Question about the initialization of theta0 in abml
ruinnlll opened this issue · 4 comments
If I understand it right, the distribution of theta0 is not a vanilla Normal distribution as it's written in the application details in the original paper and instead it's a distribution of a normal distribution multiplied by a gamma distribution. However in your code I am confused about how is that presents as it seems that you just initialize mean and logsigma of theta0. How did you implement this part? I am struggling implementing a similar algorithm like abml and really really hope you can give some help. thx:)
Hi VespaLan,
The AMBL method is to model the parameters of the based model by a multivariate normal distribution with diagonal covariance matrix: w ~ p(w | theta)
, where: theta = (mean, std)
. To obtain theta
, we need to initialize it, and then, train. In addition, the original paper included a hyper-prior: p(theta)
- a normal-gamma distribution (usually seen in statistics due to conjugate prior) to regularize theta
.
In my implementation, I was lazy to include this hyper-prior. What I did was to set the L2-regularization for theta in the optimizer. In this case, the hyper-prior is a "normal-normal" distribution. If you want to include th normal-gamma hyper-prior as stated in the original ABML paper, you can add it to the meta_loss
right before the meta_loss.backward()
.
Let me know if you still have any further concerns about the implementation.
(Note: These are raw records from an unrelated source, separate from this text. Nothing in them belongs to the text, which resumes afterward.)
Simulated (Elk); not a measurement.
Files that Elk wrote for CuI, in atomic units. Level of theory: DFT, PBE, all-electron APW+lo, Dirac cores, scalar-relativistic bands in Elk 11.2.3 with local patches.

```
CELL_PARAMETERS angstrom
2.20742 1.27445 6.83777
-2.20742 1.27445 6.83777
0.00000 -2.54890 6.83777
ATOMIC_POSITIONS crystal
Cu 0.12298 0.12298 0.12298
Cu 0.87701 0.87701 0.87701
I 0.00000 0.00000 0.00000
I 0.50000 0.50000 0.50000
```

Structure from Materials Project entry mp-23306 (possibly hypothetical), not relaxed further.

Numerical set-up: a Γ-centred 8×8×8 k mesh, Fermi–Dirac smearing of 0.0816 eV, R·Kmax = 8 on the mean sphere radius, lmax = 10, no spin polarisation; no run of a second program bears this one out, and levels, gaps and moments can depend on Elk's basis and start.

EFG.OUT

Many thanks to your reply! I am new to the field of meta learning and that helps a lot. Yes I still have questions about the details. Here is my intuition of the implementation of the normal-gamma distribution and I wonder if it's correct: I found that in the paper alpha
and beta
were not updated as theta
. So perhaps I just have to randomly sample these parameters for the initialization of theta
? (Or I should sample it every time theta
updates which makes it serve like a weight decay function.)
Hi @VespaLan
I am not sure if I can understand you. The parameters a
and b
of the hyper-prior normal-gamma (alpha
and beta
in your case) are hyper-parameters, and those are chosen (see Table 4 in the Appendix of the ABML paper). To initialize theta
, you can either sample from the hyper-prior, or sample randomly.
Oh I didn't notice alpha
and beta
is given in the appendix... I see. Now I fully understood this . Thank you so much for the quick and helpful response!